The survey showed they have no concept of minimum payments, interest, identity theft or the fact they will be paying off student loans for years to come.
The part of the survey I found particularly alarming was that one-third of high school seniors have credit cards and half have debit cards. I remember when I tried establishing credit and the first credit card I received was from Sears. In order for me to finally get approved for a Visa, I had to make payments on a car loan for over six months without any late payments. My question is, when did the rules get so relaxed that they hand out credit cards to just anyone? I was amazed to find that 16 year-olds were getting credit card offers, now something is serious wrong when that is happening. The survey showed that college students didn’t fair well either.
One-third of college students have four credits cards apiece when they graduate, and more than half of graduates have piled up $5,000 each in high-interest debt. The number of 18- to 24-year-olds who’ve declared bankruptcy has increased 96 percent in 10 years.
This is what prompted Sen. Patty Murray, D-Wash., to introduce a bill this week to target financial-literacy starting at the grade school level and reaching through adulthood.
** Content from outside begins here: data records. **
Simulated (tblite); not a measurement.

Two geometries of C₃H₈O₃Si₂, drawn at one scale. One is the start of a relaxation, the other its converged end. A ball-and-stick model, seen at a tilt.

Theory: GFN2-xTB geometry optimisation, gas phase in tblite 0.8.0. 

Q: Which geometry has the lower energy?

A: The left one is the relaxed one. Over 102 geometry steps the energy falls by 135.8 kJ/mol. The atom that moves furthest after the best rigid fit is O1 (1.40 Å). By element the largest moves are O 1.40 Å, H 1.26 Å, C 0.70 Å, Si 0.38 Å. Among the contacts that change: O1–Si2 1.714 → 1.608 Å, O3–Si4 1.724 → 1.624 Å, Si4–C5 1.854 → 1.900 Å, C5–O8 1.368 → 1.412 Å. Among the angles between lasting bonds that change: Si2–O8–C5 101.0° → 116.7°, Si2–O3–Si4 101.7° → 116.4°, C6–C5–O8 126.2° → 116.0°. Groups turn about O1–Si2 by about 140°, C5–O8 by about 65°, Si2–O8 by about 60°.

According to the survey one in five people think the way to become rich is winning the lottery, which most of us know you have a better chance at being struck by lightening than winning a mega-millions lottery.
Sen. Patty Murray wants to make sure that students are progressing and that older people have chances to take these classes.
Murray’s bill, co-sponsored by Sen. Thad Cochran, R-Miss., would provide grants to state education agencies that agreed to establish financial literacy standards and assess how well students were doing in elementary, middle and high school. Nonprofit organizations also would be eligible for grants. In addition, grants would be available to community and four-year colleges to offer financial literacy classes for their students and for older adults.
When I was in high school we had several different courses that covered this, one was called Single Survival and the other was Money, Banking & Credit. Both courses went over basic check writing, balancing a bank statement, budgets, credit card statements, savings accounts and how to deal with car loans. The benefit of taking Single Survival was it also taught basic cooking skills and how to mend clothes, if you didn’t own a sewing machine. ( For example: how to sew on a button or quick fix in tacking up a hem of a skirt.)
Did your high school offer similar courses?